Who’s on First – The Continuing Dilemma of Primary/Excess Issues
In a recent decision, Judge Sparks of the Western District of Texas addressed allocation of insurance coverage among purportedly primary and excess policies. Starnet Ins. Co. v. Fed. Ins. Co., A-16-CA-664-SS, 2017 WL 1293578, at *5 (W.D. Tex. Apr. 6, 2017). Three policies were relevant to coverage for local pollution damage caused by an oil well blow-out for which the insured, BBX, was responsible. Two of the policies were not typical CGL policies but were specialty coverages written for oil and gas risks. The “Burke-Daniels Policy” issued by “Lloyds”, provided “Cost of Well Control and Extra Expense Coverage” with limits of $25 million. The “Vigilant Policy” provided “Energy Industries Liability Insurance” for BBX with a limit of $1 million per occurrence. The third policy, the Federal Policy, was a Commercial Excess and Umbrella Policy with two coverages, one for excess coverage over scheduled insurance and one for excess coverage over risks not covered by underlying insurance.

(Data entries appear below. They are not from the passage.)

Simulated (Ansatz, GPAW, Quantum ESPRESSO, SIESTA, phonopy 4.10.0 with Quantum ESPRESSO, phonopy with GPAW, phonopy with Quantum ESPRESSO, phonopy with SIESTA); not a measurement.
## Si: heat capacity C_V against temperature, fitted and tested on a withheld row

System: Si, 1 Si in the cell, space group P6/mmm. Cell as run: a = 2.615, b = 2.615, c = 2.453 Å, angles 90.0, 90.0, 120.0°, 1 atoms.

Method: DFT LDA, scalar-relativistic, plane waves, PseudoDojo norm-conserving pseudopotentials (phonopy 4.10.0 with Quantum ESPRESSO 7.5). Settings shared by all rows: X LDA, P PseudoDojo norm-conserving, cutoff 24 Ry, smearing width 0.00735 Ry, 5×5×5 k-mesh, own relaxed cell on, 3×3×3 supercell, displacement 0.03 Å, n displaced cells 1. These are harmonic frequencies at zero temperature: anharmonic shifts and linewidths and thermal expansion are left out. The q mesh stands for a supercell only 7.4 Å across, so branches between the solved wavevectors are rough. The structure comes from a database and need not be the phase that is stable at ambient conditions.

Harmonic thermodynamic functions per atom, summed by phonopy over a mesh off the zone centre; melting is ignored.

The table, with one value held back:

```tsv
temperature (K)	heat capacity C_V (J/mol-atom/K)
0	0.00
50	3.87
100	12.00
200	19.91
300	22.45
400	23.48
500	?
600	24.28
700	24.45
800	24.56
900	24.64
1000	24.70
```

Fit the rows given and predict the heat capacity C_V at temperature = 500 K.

Following the blowout, approximately $4.056 million of the clean-up expense was allocated to BBX’s working interest. Vigilant paid BBX its single occurrence policy limits of $1 million under the Vigilant Policy. Lloyds, however, declined to pay the balance of $3.056 million under the Burke-Daniels “Cost of Well Control” policy, but agreed to pay only 50% of the cleanup expenses, something over $2 million. Federal then refused to pay BBX the remaining $1,028,274.49, asserting its policy was excess over the other policies and the Burke-Daniels policy had remaining limits available. Lloyds paid the difference and sued Federal in subrogation, asserting Federal’s coverage was not excess but co-primary with the other two policies.
The Court noted that the Burke-Daniels Policy contained an “other insurance” clause providing “[i]n the event there is other insurance, which insures to the Assured’s benefit covering any loss, damage, liability or expense covered hereunder, this insurance shall not pay until such other insurance is exhausted.” Id. at 2. The Vigilant Policy included the more standard “other insurance” provision stating the insurance “is primary, except to the extent that the Excess Insurance provision” applies. It also provided that, as to co-primary insurance, it “will share with all that other insurance by the method described in the Method of Sharing provision”. That clause provided for sharing with other insurance in “equal shares” if permitted by the other policies, or pro rata according to limits if the other insurance did not provide for equal shares.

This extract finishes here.